On the roof of a building in the heart of the capital that houses the Italian Federation of Beekeepers (FAI), 15 beehives are abuzz with activity.

"This is an experimental urban hive that we are using to collect data of scientific interest, in order for example to devise a plant biodiversity map of Rome," FAI president Raffaele Cirone told AFP.

"However, we are also studying the adverse effects of being in the centre of a big city," added Cirone, who is looking for the harmful residue of fine particles PM10 and PM2.5, heavy metals and micro-plastics.

Instruments measuring the number of fine particles in the air are placed a few steps away from the rooftop hives.

Data taken from the instruments will be compared with the honey produced in the hives, which is periodically removed and analysed by the scientists.

"The scientists will be able to better understand the movements of these particles, if and how much they rise from the ground and whether they settle," Cirone said.

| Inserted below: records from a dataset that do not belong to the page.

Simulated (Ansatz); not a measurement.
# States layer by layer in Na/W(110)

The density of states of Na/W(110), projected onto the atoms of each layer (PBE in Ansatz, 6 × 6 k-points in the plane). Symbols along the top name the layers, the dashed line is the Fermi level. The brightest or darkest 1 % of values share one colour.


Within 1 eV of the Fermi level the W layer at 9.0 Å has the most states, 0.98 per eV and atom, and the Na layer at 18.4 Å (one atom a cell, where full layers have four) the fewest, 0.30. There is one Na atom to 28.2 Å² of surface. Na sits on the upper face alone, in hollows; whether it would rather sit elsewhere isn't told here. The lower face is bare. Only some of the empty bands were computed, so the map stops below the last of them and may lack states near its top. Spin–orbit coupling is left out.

In total around a dozen roofs in the centre of Rome house the hives, including one at the top of a Carabinieri building.

The aim is to move towards a larger colony of high rise helpers, Davide De Laurentis, deputy Commander of the force's forestry, environmental and agri-food unit, told AFP.

De Laurentis, who describes bees as "nature's sentinels", says that the initiative could be rolled out in other major Italian major cities that suffer from problems with pollution.